Thursday, November 16, 2006

And McCain throws his hat in the ring.

I should probably state upfront that, historically, I vote democrat. Given my husband's career, this has gotten a lot of laughs and a fair amount of heckling. To be fair, I've only been able to vote in a handful of elections so far, and with the exception of a ballot for Harry Browne in 2000, I have happily checked boxes next to the names of Clinton and Kerry.

I would argue that I am a fiscal republican and a social democrat. I understand that it is a paradoxical thing to be but that's just where I am these days. And as for morals, well, I just think they are a bit to slippery to even attempt to legislate. CPT Dick believes that I will become more conservative over time and though I can see a bit of that, I don't think it's in the way that he thinks. Because the only place in which I want to draw lines about how people conduct themselves is in terms of personal and fiscal responsibility. And slowly but surely, I'm beginning to believe the possiblity of legislating common sense is about as likely as Nancy Reagan coming out as a cokehead.

But let's go back to the election in 2000. Sure, when you mention it, everyone gets all fired up one way or another. It's the "stolen" election or the election that showed that Joe America cares about strong moral and family values (which don't include, apparently, oral sex from interns). But for me, that election is all about dirty pool. It is the election in which I might very well have voted Republican, if the GOP had the sense enough to put John McCain on the ticket. But they did not because a political mastermind named Karl Rove twisted both the history and the words of Senator McCain to make him seem weak, immoral and psychologically unsound. It was a disgusting display of negative campaigning and I was very sad to see that the majority of Republicans were stupid enough to fall for it.

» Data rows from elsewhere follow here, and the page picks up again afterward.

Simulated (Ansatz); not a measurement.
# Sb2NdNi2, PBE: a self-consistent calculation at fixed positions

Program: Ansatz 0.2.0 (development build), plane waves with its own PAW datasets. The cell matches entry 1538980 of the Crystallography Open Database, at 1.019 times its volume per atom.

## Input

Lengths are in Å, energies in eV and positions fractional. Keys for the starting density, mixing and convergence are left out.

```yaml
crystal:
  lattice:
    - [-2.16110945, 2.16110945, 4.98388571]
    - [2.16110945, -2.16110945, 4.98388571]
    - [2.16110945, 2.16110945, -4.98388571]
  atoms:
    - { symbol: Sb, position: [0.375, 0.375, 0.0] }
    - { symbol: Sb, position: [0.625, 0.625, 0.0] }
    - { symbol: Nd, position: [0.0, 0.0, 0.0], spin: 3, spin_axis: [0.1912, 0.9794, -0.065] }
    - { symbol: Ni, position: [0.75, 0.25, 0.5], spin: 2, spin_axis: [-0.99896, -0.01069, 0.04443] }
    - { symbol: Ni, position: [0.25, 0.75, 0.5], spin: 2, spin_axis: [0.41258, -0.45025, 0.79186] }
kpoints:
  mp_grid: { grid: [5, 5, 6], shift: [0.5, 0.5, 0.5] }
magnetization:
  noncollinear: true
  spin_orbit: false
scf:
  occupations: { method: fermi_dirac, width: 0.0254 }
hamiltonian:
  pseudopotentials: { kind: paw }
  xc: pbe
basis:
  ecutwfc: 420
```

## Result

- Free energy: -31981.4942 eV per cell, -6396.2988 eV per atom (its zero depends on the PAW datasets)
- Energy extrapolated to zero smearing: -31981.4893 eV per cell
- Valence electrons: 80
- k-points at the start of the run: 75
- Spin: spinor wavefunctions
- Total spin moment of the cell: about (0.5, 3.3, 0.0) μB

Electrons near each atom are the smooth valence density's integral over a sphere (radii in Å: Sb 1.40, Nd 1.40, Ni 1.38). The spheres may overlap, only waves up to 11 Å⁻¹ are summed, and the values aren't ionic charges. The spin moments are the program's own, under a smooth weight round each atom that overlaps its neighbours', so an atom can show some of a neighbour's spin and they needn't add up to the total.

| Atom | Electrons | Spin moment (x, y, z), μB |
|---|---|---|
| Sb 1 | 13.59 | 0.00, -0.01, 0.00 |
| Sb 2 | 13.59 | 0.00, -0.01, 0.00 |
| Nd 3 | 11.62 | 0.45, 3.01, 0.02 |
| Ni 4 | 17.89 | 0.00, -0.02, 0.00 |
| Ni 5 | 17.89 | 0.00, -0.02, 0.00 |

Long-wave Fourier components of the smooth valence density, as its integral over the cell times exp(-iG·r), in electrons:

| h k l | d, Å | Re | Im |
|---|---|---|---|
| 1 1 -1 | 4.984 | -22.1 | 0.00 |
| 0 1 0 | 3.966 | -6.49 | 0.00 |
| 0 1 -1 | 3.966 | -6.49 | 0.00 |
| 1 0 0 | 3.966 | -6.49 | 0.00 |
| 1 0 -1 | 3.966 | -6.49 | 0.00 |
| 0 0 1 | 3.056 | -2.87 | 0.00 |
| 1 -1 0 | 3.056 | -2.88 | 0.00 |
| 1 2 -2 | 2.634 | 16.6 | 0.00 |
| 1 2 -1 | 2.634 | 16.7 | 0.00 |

But I am hopeful that the very attributes that were used against McCain in 2000 may be the ones that get him the recognition he deserves this time around. During a time of war, would it not be in America's best interest to have a leader who has actually fought for his country? When we are so carefully walking a line between intelligence gathering and torture, do we need the input of "echelons above reality" staff or someone who can speak to the experience of both a prisoner and a serviceman?

Will I vote for him in 2008? I do believe that Senator McCain is the kind of leader that this country needs. I think he is honest, forthright and an outstanding public servant. He is the kind of politician who doesn't make you feel dirty, who you really feel is working for the best interests of our country instead of the best interests of himself, his family and his business cronies. But he is also a staunch conservative who is against legalized abortion. That is a tough one for me. Though he has publicly stated that a constitutional ban on gay marriage is "un-Republican" and is working with Ted Kennedy of all people on guest worker legislation for immigrants, he is not a "soft" Republican and anyone who thinks otherwise is dead wrong.

A while back, a friend of mine went to hear McCain speak during his book tour. She, like many, wondered if perhaps McCain was more of a Republican in name only. She saw many democrats and independents in the audience that day probably wondering, like her, if the Senator from Arizona might be the kind of candidate they could get behind. But McCain opened his speech with the following line:

"Make no mistake about it. I am a conservative Republican."

So can I, in good conscience, vote for McCain? I can't rightly say. But his ability to be so forthright when he's just warming up the crowd for 2008 has got my attention.

So Senator McCain, I'm listening. Let's see what you have to say.